Deacon David Cahoon is a carpenter on the holiest of deadlines: to build the altar from which Pope Francis will celebrate Mass before an al fresco crowd of thousands in Washington next month.

"Thirty-seven days left," he said Monday, sweat beading on his brow, as the altar and accompanying papal chair took shape in a dusty cabinetmaker's shop an hour's drive from the US capital.

"One day late is not going to make it... but I'm honored and blessed to do it," he said.

Graceful in its simplicity, the altar pays hommage to the Vatican's recent encyclical letter to bishops on the environment and global warming with its use of recycled fiberboard and American-sourced poplar and cherry veneer.

Besides the papal chair, it will be complemented by 12 other pieces, including a set of eight deacons' chairs and an ambo, or lectern, from which the Gospel will be read.

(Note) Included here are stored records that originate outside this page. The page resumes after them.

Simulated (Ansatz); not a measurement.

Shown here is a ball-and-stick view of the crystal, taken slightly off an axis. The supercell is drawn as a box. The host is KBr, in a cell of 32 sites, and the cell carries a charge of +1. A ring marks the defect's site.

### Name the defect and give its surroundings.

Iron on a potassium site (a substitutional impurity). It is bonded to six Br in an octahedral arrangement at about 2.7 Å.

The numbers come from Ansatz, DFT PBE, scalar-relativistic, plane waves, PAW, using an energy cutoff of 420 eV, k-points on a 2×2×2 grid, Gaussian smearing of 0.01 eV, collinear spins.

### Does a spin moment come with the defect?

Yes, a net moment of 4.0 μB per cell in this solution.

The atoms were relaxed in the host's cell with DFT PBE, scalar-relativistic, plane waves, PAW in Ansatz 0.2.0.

"We're not using South American stuff from the rain forest," Cahoon, 58, told Agence France Presse with pride as his partner Carlos Hernandez put sandpaper to some rough edges.

 

- Like Jesus, a carpenter - 

"Deacon Dave" -- who, following in the footsteps of Jesus, found his calling in carpentry -- is no stranger to the pressures of building to papal order.

After all, he built the altar used by the late pope Benedict XVI on the last visit to the United States by a Roman Catholic pontiff, back in April 2008.

"'Hey, Deacon, you think you'd like to do it again?'" he remembered a bishop asking him after a confirmation ceremony this summer at his local parish in rural Maryland.

"So it developed from there."

Pope Francis arrives in Washington on September 22 on a tour -- his first since his investiture -- that will also see him in New York and Philadelphia, Pennsylvania.

The new altar will be a centerpiece of the Mass that Pope Francis will celebrate on the east portico of the Basilica of the National Shrine of the Immaculate Conception.

The basilica, in northeast Washington, is the biggest Roman Catholic house of worship in North America, and one of the 10 largest in the world, with one million visitors a year.

From the altar that Cahoon is building, Pope Francis will canonize Junipero Serra, the Spanish missionary who in the 18th century introduced Christianity to California.

 

- Winning design - 

The altar's design is the result of a competition among students at the Catholic University of America (CUA), next door to the basilica, that involved 18 teams.

It salutes the Argentine pontiff's Jesuit background, with four columns to signify the four vows taken by members of the Society of Jesus.

Together those four columns create three arches, representing the Holy Trinity. A removal stone slab will rest on top of the altar.

"To be honest, all of our inspiration came right from the basilica," said Joe Taylor, 23, a member of the winning team who has just graduated from CUA's architecture program.

"We took a really contextualist approach," he told AFP. "We wanted to design an altar that looked like it belonged to the basilica and had always been there."

That's just as well, because plans call for the altar to remain a permanent fixture of the basilica, built in the Byzantine-Romanesque style, after the papal visit.

In his baggy carpenter's trousers and the dark blue T-shirt of the woodworking company, aptly named the Saint Joseph Carpentry Shop, Cahoon said he feels "lucky and graced."

His past commissions have ranged from fixing the steeple of his small parish church to restoring the pews in historic Saint John's Episcopal Church in Washington, a favorite place of worship for many American presidents.

As a devout Catholic, however, making things with his own hands for a pope is like nothing else, and Cahoon said he is "deeply excited" by the upcoming visit.

"It's like our father coming home on a wonderful visit," he said. 

"And we're kind of bringing out the good china to celebrate a meal with our papa."